20.66 Acre Unpatented Lode Mining Claim on Federal Land in the Historic Red Mountain, CA Mining District
There is a fair amount of tailings that may be worth re-running with today’s more efficient processing methods, but I think for the serious miner, the value is going to be in the workings underground.
The ruins from the original cabin are only about 75 feet away from the mine (nice commute) and of course they are protected, so you’ll want to leave them alone. But fascinating to see that kind of history right in front of your eyes. Several working operations nearby.
People are still pulling enough gold out of the ground in this area to justify the time and expense – which is a good thing and not something you see in every area. Good access and good roads right to the base of the mines on this claim. Two wheel drive is all you will need and only about a mile and a half off the paved road (Route 395), so easy to get in and out. The claim is about a 30 minutes outside of Ridgcrest, which is a fairly large high-desert community, so easy access to supplies and equipment (Walmart, numerous restaurants, fast food and gas stations) as well as a lot of options for lodging.
HISTORY ON THE MINE:
First claimed and worked by AJ Bannister from Philadelphia in 1868, the Betty Mine could very well be one of the original claims staked and actually worked in the Red Mountain area when the gold rush stampede began a year or two earlier. Records are difficult to obtain from this period, so we can’t see what type of money this mine made, but it does show that the mine was worked to a depth of 110 feet and had more than 650 feet of horizontal cuts, drifts and adits. I got a reading of 94’ with a laser range finder, so there may be some debris or rock at the bottom.

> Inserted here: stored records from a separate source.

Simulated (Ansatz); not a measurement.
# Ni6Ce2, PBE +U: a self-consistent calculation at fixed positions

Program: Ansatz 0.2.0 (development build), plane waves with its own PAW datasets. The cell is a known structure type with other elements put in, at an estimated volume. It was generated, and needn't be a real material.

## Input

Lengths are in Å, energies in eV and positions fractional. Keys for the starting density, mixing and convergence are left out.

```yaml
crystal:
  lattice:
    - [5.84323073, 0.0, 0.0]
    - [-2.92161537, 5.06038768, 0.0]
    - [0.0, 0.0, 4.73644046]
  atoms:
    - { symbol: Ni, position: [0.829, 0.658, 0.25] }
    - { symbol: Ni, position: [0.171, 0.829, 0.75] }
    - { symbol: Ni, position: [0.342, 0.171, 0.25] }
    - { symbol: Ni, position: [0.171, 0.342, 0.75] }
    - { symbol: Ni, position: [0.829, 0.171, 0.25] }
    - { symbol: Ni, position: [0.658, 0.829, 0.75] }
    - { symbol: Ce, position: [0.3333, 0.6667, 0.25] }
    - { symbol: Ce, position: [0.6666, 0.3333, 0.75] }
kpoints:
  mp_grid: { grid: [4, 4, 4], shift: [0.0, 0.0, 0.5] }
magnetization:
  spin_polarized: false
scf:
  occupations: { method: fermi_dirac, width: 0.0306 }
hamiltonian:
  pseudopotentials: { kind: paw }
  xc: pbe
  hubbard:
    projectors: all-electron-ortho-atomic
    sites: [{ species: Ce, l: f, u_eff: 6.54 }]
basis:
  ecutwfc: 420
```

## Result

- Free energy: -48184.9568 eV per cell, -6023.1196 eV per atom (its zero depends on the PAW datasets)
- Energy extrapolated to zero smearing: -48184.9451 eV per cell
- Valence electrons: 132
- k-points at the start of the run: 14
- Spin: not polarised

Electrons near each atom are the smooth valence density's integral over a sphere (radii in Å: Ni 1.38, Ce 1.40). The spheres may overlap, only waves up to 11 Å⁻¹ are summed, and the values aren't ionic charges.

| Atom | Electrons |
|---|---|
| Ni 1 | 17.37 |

Come to Hike, Camp, Ride and Shoot - or come to pull some shiny rock$ out of the ground;-)
ABOUT THE MINING DISTRICT
RED MOUNTAIN MINING DISTRICT
The Red Mountain district has long been of interest to large and small-scale prospectors using both dry washers and in more recent times, metal detectors. The district lies near the Kern-San Bernardino County border in the vicinity of the town of Red Mountain, about 40 miles northeast of Mojave and 30 miles north of Kramer.
The Red Mountain district, which is mainly in Kern County, has been chiefly a source of hard rock gold, but has also been noted for significant silver recovery. Although this region was prospected as early as the 1860s, no significant finds were made at that time. It was not until placer gold was discovered in 1893 in Goler Wash, in the El Paso Mountains 15 miles to the northwest, that there was any mineral production.
Numerous short-lived dry-washing camps soon sprang up in various locations along the El Paso range. As a result of this activity, the Yellow Aster mine, the most important hard rock mine at nearby Randsburg, was discovered in 1895. Other discoveries were made, and the rich ore recovered in these early operations led to a gold rush.
The district was once called Osdick, was named after one of the origianl miners. In early years the ore was shipped out of the area for treatment, but a 100-stamp mill was erected at the Yellow Aster mine in 1901 and other mills were built soon afterwards. During the early days some difficulty was encountered in concentrating the placer gold found near Randsburg because of the presence of large chunks of "heavy spar" or scheelite (an Tungsten ore mineral). The Atolia area was an important source of tungsten metal for the US, especially during the times of the two World Wars.
Large-scale gold mining continued until 1918, but small-scale placer operations continued through the 1930s, and to a lesser extent even into the present. The famous and highly productive Kelly or California Rand silver mine was discovered in 1919 and was operated on a major scale through the 1930s. Gold production from the district was substantial in the 1930s and continued into the early 1940s.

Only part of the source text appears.